Researchers have finally cracked the code on voice cloning in real-time. It has arrived. Deepfake conversations will now become a reality.
ByteDance has created powerful new software that will allow its users to instantly change their voice into another person’s using generative AI technology. ByteDance is the parent company of TikTok.
The tool called StreamVoice is not yet available to the public, but it is already sparking fraud concerns among experts.
Clone A Voice With A Single Utterance Of Voice
The instant voice cloning software was created by researchers at Northwestern Polytechnical University in China, along with some researchers at ByteDance. This is the same University that China accused the US government of launching cyberattacks against it. The school is known for doing military research.
It’s a powerful piece of AI that could change everything we know about Voice Cloning which has been limited to offline up until now.
Researchers say that the StreamVoice software can perform real-time conversion of anyone’s voice into the cloned voice using a “single utterance of speech from the voice they are imitating.
And the solution is fast and nearly undetectable. The voice conversion occurs at the speed of live streaming, according to the experts, with only 124 milliseconds (about 1/10th of a second) delay.
Zero-Shot Voice Conversion
The AI model boasts zero-shot voice conversion, meaning that it can successfully clone any word in the target’s voice even if it has not been trained on that particular word.
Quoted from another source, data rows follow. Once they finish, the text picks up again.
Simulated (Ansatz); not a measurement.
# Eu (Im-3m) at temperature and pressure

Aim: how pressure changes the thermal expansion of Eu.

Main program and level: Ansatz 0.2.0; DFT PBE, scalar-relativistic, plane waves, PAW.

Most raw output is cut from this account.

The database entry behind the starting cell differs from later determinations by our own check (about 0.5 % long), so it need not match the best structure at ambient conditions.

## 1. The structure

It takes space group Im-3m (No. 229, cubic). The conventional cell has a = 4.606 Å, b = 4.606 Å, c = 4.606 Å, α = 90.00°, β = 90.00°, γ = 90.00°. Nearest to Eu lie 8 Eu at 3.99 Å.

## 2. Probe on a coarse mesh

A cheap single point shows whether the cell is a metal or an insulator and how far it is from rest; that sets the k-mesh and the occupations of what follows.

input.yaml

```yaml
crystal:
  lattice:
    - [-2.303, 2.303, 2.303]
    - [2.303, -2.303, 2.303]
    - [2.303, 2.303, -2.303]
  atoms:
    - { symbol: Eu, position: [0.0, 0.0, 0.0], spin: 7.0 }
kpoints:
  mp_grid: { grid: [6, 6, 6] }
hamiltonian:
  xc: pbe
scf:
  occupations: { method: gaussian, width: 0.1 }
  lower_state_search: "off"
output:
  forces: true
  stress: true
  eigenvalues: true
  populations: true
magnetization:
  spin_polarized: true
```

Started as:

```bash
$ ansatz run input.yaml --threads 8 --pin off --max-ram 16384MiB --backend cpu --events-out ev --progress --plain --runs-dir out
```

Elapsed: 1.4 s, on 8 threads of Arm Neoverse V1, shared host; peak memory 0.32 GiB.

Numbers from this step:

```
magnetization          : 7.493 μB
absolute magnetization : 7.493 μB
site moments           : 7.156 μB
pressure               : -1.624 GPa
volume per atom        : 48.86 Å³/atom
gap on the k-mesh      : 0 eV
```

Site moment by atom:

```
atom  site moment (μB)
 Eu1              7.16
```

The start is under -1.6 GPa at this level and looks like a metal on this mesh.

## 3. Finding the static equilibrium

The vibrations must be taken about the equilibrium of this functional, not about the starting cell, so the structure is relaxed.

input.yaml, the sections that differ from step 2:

Researchers trained the tool on voices speaking in Mandarin and one multilingual set that included English, Finnish, and German.
They used a voice dataset called Aishell3, which contains roughly 85 hours of emotion-neutral recordings spoken by 218 native Chinese Mandarin speakers and a total of 88,035 utterances. And they used Meta’s Llama AI platform to build and test the AI voice cloning model.
The researchers express some concerns about how the technology could be used negatively.
In the paper, the researchers caution readers, “Since StreamVoice can convert source speech to desired speakers, it may carry potential risks of misuse for various purposes, such as spreading fake information or phone fraud.”
What Will TikTok Do With This AI Cloning Capability?
Will ByteDance unleash this real-time voice cloning capability into the wild? This certainly would be a hit on TikTok. Imagine doing a video in the voice of a celebrity or politician.
This would certainly be a significant enhancement over the current voice cloning capability, which, until this point, has only been available offline and not in real-time.